It’s maybe happened to you.

You’re at work, in class — in a room where you’re the only person of color.

Someone makes a racist joke or comment, and everyone starts laughing.

What do you do?

Do you laugh along with everyone else, so you’ll fit it? Do you call them out on their foolishness? Or do you just ignore them, letting their words slide to the wayside?

Student athlete Jasmine Orsted faced exactly that conundrum when she tried to earn a spot on Mary Washington’s basketball team. 

A talented player all her life, Orsted worked her way up through Virginia’s youth leagues, and spent a year dominating the court at Northern Virginia Community College before making the jump to Mary Washington.

She liked that the school was close to her parents; she planned to save money by living at home, and looked forward to seeing her mother and father in the stands during home games.

But in the pre-season, as Orsted worked hard to earn a spot on the team, she found her teammates comments and jokes to be unacceptable and hurtful. 

The Washington Post reports that one white player wondered to the team “why black people name their kids the way they do.” Another white player was quick to respond that she “never had to worry about that,” seeing as her high school “wasn’t in the ghetto.”

Orsted says when she heard things like this, she “was astounded. I couldn’t believe that somebody would actually say that, especially in the presence of somebody that’s black.”

Things soon took a personal turn when Orsted’s teammates began to question her about her ancestry. “So you have a white dad who married a black woman and they had a baby together?” one player asked Orsted.

As she struggled to respond, Orsted said, “They just all fell on the ground laughing. And I’m standing there like — this is 2014 at the time, that’s not something unheard of, I don’t understand how it could be funny.”

Orsted went to her coach, Deena Applebury, for some support. Her mother suggested that she record her meeting with Applebury, and she did. 

After asking the coach to address the racial comments, Applebury can be heard on the recording saying, “When you have, you know, a group versus one person, I kind of have to go with the group because it’s a team sport, for right, wrong or otherwise.”

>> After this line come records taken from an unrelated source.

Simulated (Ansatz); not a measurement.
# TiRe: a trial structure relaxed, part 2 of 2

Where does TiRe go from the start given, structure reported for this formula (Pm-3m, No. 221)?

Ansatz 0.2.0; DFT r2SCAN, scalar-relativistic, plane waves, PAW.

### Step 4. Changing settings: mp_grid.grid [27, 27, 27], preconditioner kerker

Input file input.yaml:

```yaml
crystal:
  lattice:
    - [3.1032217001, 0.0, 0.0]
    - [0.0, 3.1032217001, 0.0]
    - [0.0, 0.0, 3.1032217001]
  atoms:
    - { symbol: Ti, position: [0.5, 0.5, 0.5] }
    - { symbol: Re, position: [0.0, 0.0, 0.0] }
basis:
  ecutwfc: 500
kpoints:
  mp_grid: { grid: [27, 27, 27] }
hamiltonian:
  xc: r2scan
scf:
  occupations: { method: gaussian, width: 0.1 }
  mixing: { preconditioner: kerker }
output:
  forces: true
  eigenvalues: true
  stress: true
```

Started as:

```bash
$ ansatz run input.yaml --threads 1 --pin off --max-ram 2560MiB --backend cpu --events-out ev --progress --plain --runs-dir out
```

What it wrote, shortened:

In the same meeting — two weeks before tryouts for the main season — Applebury told Orsted not to bother trying out, seeing as she wasn’t “really bonding with the kids.”

After being barred from trying out, Orsted and her family sued Mary Washington. As the suit unfolded, more racial issues came to light, including similar troubles on the men’s basketball team, and allegations of a school administrator saying that comments such as those Orsted heard ought to be taken as a “compliment.”

In the end, Orsted and her family settled out of court for $160,000, and Mary Washington did not have to admit any wrongdoing.

Orsted now plays for Bowie State University, and said, “I just want anybody else who goes through this to know that they have to believe in themselves and not let anybody make them think that they’re being too sensitive, that they’re the issue.” 

To those that are facing similar difficulties, Orsted says to stand up, and to never “let the bullies win.”